KBR has received a five-year task order from the U.S. Air Force to safeguard the service branch’s technical architecture and software.
The $44 million task order is in support of the Air Force Life Cycle Management Cyber Systems Engineering Directorate and puts KBR in charge of ensuring that USAF computer programs are not tampered with, intercepted, disclosed, modified or destroyed by unwanted parties, the Houston, Texas-based contractor said Monday.
“We are excited to be a part of this significant project to protect the Air Force’s most vital systems, to include command and control, force protection and emerging technology systems and capabilities,” said Byron Bright, president of KBR government solutions.
KBR’s work under the task order will entail research, analysis and evaluations of various USAF programs in order to detect, diminish and purge weak spots in their digital lines of defense. The contractor’s efforts are aimed to lessen cyber risks for USAF systems and software users. The team will also run tests in order to gauge the proper installation of information security policies and procedures recommended by the Department of Defense, USAF and the Federal Information Security Modernization Act.
The task order was awarded under the DOD Information Analysis Center’s multiple-award contract vehicle. The MAC vehicle is an ongoing effort by the USAF’s 774th Enterprise Sourcing Squadron to bolster the knowledge base of the Defense Technical Information Center and contribute resources to the research and development and science and technology communities.
Bright, who is a three-time recipient of the Wash100 Award, also shared that the new award is indicative of the company’s deepening cybersecurity capabilities and builds on a series of new wins for KBR in Air Force cybersecurity.

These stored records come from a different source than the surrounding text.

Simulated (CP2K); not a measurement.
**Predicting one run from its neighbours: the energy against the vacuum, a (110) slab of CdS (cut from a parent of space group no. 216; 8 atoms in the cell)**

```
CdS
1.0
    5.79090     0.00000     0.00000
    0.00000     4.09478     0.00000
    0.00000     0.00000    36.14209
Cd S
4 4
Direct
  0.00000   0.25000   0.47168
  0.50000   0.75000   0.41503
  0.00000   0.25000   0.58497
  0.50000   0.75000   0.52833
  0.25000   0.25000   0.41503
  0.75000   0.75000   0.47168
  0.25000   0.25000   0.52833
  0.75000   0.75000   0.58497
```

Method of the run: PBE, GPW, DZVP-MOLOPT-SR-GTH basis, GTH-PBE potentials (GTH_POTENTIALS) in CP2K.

Among these recent USAF contracts are two DOD IAC MAC awards for KBR announced last week, amounting to $106 million. One is a $65 million five-year recompete task order to conduct test and evaluation, among other services, for the C-130 aircraft. The other is a $41 million recompete task order to perform research, analysis and supply recommendations for a Air Force Life Cycle Management Center training platform.